AMENDED POWER OF ATTORNEY

        The person whose signature appears below constitutes and appoints Alan P. Timmins as his or her true and lawful attorney-in-fact and agent with full power of substitution and resubstitution, for him or her, in his or her name, place and stead, in any and all capacities to sign and file with the Securities and Exchange Commission amendments to a Registration Statement on Form S-3 (SEC File No. 333-68502, filed August 28, 2001) covering the registration and sale of 35,211 shares of AVI BioPharma, Inc.'s common stock ("Common Stock") held by Boston Healthcare Associates, Inc. ("BHA") and 4,760,564 shares of Common Stock held or acquirable by Medtronic Asset Management, Inc. ("2001 Form S-3") (which filing was authorized by the prior Power of Attorney dated August 23, 2001 which this Amended Power of Attorney replaces and supercedes), as required to comply with the registration requirements of such shares under the Securities Exchange Act of 1933, as amended from time to time and additionally authorizes the inclusion of up to an additional 500,000 shares of Common Stock for which the Company has registration obligations (including an increase in the number of shares of stock being registered for BHA), or as deemed necessary by such attorney-in-fact, granting unto such attorneys-in-fact and agents, full power and authority to do and perform each and every act and thing requisite and necessary to be done, as fully to all intents and purposes as he or she might or could do in person, hereby ratifying and confirming all that said attorneys-in-fact and agents or their substitutes may lawfully do or cause to be done by virtue thereof.

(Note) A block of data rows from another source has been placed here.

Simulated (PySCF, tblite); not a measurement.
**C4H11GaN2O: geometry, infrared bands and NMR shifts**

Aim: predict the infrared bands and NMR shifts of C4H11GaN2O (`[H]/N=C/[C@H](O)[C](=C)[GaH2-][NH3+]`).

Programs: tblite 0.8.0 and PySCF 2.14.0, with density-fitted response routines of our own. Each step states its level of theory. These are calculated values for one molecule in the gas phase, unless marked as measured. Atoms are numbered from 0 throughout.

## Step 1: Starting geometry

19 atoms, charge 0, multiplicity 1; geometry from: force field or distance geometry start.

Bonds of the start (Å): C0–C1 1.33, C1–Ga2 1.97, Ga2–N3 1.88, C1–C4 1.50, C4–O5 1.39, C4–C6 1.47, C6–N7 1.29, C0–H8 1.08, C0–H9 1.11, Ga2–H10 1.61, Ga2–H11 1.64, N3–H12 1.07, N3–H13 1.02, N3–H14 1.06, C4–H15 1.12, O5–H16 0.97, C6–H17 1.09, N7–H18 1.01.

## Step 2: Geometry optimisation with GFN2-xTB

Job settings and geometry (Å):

        This power of attorney shall remain in full force and effect and may be relied upon by such attorneys-in-fact and agents unless the undersigned files a revocation thereof with the Securities and Exchange Commission.

        DATED effective April 22, 2002.


 

 

/s/  
DENIS R. BURGER      
DENIS R. BURGER, Ph.D.
Chairman of the Board and
Chief Executive Officer
(Principal Executive Officer)

AMENDED POWER OF ATTORNEY

        The person whose signature appears below constitutes and appoints Alan P. Timmins as his or her true and lawful attorney-in-fact and agent with full power of substitution and resubstitution, for him or her, in his or her name, place and stead, in any and all capacities to sign and file with the Securities and Exchange Commission amendments to a Registration Statement on Form S-3 (SEC File No. 333-68502, filed August 28, 2001) covering the registration and sale of 35,211 shares of AVI BioPharma, Inc.'s common stock ("Common Stock") held by Boston Healthcare Associates, Inc. ("BHA") and 4,760,564 shares of Common Stock held or acquirable by Medtronic Asset Management, Inc. ("2001 Form S-3") (which filing was authorized by the prior Power of Attorney dated August 23, 2001 which this Amended Power of Attorney replaces and supercedes), as required to comply with the registration requirements of such shares under the Securities Exchange Act of 1933, as amended from time to time and additionally authorizes the inclusion of up to an additional 500,000 shares of Common Stock for which the Company has registration obligations (including an increase in the number of shares of stock being registered for BHA), or as deemed necessary by such attorney-in-fact, granting unto such attorneys-in-fact and agents, full power and authority to do and perform each and every act and thing requisite and necessary to be done, as fully to all intents and purposes as he or she might or could do in person, hereby ratifying and confirming all that said attorneys-in-fact and agents or their substitutes may lawfully do or cause to be done by virtue thereof.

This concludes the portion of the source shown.